WACH's new May quarter estimates are $448 million in revenue and $0.27 in EPS, up from $440 million and $0.25. FY07 (May year-end) goes to $1.92 billion and $1.34, up from $1.91 billion and $1.24. Maintains Market Perform.

- Merrill Lynch notes the question du jour following National's revenue outlook will likely be whether or not the analog market is bottoming. Indications of distributor inventory declines coupled with booking increases suggest it's a possibility. The notion is supported by a decline of National's internal inventory of 3%, although they note days are up to nearly 90 days. ML thinks we're close enough to the trough to turn the focus to which companies are best positioned to leverage an industry uptick.

Unlike many of its peers, National still has viable margin levers to pull when the sector returns to revenue growth. In an environment where many analog players are struggling to balance growth and margins in their long-term strategies, the firm finds National coming off a very weak revenue trajectory with a solid 59.8% gross margin on just mid-50% utilization. A look at mix yields further potential upside to margins, as the higher margin standard analog business still only represents 84% of total revenue.
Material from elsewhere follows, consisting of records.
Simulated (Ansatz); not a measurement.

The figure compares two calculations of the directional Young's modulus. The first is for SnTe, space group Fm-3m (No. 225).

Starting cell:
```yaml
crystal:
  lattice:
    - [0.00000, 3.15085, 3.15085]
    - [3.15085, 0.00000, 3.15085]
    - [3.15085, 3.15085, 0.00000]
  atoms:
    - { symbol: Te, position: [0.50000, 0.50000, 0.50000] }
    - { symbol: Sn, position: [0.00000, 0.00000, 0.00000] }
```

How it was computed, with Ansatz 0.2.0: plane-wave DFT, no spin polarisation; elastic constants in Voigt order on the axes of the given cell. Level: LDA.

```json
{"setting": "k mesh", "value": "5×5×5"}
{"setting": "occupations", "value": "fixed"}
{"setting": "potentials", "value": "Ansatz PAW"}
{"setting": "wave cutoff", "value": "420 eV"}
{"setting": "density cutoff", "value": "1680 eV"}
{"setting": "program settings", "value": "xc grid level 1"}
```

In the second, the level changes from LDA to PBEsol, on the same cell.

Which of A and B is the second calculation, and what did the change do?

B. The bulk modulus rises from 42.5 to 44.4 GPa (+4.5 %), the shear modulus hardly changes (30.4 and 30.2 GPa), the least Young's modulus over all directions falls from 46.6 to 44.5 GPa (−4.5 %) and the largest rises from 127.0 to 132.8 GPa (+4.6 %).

- JP Morgan says National is the third semiconductor company in the past three weeks with a book-to-bill above 1.0 and they expect more companies to report book to bill ratios above 1.0 as 1Q07 progresses.

Inventory build concerning. Inventory increased 14 days QoQ from 77 days in F2Q07 to 91 days in F3Q07, above the company's target range of 75-80 days and the highest since 1997. JPM is concerned the inventory build will mute margin recovery during C07.

As a result, they are raising F07 revenue and EPS estimates from $1.9 billion and $1.03 to $1.9 billion and $1.08 but lowering F08 revenue and EPS estimates from $2.0 billion and $1.25 to $1.9 billion and $1.16 due to a muted recovery. Maintains Neutral.

Notablecalls: NSM sure sounded optimistic. That comes only a month after they warned. The co has large exposure to cellural handset markets and noted seeing some real order strength there. As several tier-1 houses have upgraded the shares over the past couple of weeks I suspect the upside from levels reached in after hours action is limited.